‘Gayby’ is the new single from Sam Vance-Law, available today on Caroline International and taken from his forthcoming debut album ‘Homotopia’. The follow-up to sublime debut single ‘Prettyboy’ and his almost flippant second single ‘I Think We Should Take It Fast’, ‘Gayby’ is another highly original song that blends lyrical wit with deft musicality.
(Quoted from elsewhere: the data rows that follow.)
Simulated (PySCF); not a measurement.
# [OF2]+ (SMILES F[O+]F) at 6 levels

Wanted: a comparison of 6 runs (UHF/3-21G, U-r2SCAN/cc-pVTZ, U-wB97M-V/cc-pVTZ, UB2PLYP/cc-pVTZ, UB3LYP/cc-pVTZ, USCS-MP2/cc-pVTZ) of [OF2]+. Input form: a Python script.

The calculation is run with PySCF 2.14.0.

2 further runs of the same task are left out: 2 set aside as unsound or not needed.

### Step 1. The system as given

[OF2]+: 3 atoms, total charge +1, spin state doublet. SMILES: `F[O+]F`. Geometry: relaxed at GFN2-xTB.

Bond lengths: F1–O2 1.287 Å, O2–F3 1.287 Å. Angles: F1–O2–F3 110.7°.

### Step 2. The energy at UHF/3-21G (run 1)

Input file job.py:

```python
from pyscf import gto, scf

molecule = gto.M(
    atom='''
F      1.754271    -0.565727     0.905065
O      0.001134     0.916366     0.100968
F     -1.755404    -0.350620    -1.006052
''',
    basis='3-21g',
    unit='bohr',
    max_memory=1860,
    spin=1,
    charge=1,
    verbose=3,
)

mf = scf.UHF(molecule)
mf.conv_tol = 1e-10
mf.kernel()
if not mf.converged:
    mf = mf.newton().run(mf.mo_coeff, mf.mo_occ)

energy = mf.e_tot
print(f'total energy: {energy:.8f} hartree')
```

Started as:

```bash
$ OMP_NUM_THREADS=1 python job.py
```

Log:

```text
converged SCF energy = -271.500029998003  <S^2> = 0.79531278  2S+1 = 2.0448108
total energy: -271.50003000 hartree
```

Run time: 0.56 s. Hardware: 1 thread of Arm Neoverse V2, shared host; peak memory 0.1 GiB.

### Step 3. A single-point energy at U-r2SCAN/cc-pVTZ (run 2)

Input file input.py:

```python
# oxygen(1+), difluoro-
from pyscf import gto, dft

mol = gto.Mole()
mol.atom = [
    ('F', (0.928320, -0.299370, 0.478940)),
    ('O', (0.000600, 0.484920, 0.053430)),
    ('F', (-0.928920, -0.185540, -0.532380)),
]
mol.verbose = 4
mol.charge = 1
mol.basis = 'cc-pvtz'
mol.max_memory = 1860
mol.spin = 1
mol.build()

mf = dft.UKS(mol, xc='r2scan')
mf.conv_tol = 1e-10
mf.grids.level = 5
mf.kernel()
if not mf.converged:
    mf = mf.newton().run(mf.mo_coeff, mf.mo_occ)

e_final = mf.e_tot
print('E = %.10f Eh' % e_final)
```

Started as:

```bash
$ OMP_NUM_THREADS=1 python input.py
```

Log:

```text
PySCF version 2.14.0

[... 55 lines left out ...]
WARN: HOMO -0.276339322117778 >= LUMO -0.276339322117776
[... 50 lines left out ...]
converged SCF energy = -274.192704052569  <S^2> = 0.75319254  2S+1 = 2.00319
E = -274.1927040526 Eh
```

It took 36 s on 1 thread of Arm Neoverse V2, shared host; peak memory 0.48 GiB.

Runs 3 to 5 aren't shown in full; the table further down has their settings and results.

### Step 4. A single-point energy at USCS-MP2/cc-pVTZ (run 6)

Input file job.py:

Born in Canada and raised in Oxford, England, Sam started to learn to play the viola and violin at four years old. Later he sang for the famous Choir of New College Oxford. Given this, it is perhaps unsurprising that ‘Homotopia’ is a notable exercise in literate pop rooted in classicist traditions. A collection that could sit comfortably alongside the likes of
John Grant, The Magnetic Fields and Father John Misty, it’s also unafraid of nodding to – among other forms – theatre, operetta and orchestral pop.
Produced by Konstantin Gropper (aka Get Well Soon) the album was recorded in Berlin and sees Vance-Law confronting, head-on, what are still seen – by some – as taboos, always sincerely, never sanctimoniously, and sometimes with tongue in cheek.
“I’d been frustrated by a few things, particularly the queer/gay music I’d been hearing,” says Sam Vance-Law about the motivation behind the album.
“It seemed to focus on two themes: victimhood and pride. I wanted to capture, through various narratives, some of the gay experience, as it is now, without judgement.”
With the freedoms, we’re used to more vulnerable than at any point in recent memory, with bigotry and intolerance now seemingly legitimised as acceptable forms of discourse. ‘Homotopia’ is a timely album, one which offers a series of vital, vivid and revealingly candid snapshots of life for a gay man in the 21st Century. Fearless and frank, wise and witty, it finds 30-year-old Vance-Law spinning tales of love, lust, beatings and babies against an ingeniously realised musical backdrop that plays with the genre while refusing comparison.
The album’s striking cover art is by the celebrated German contemporary artist Norbert Bisky.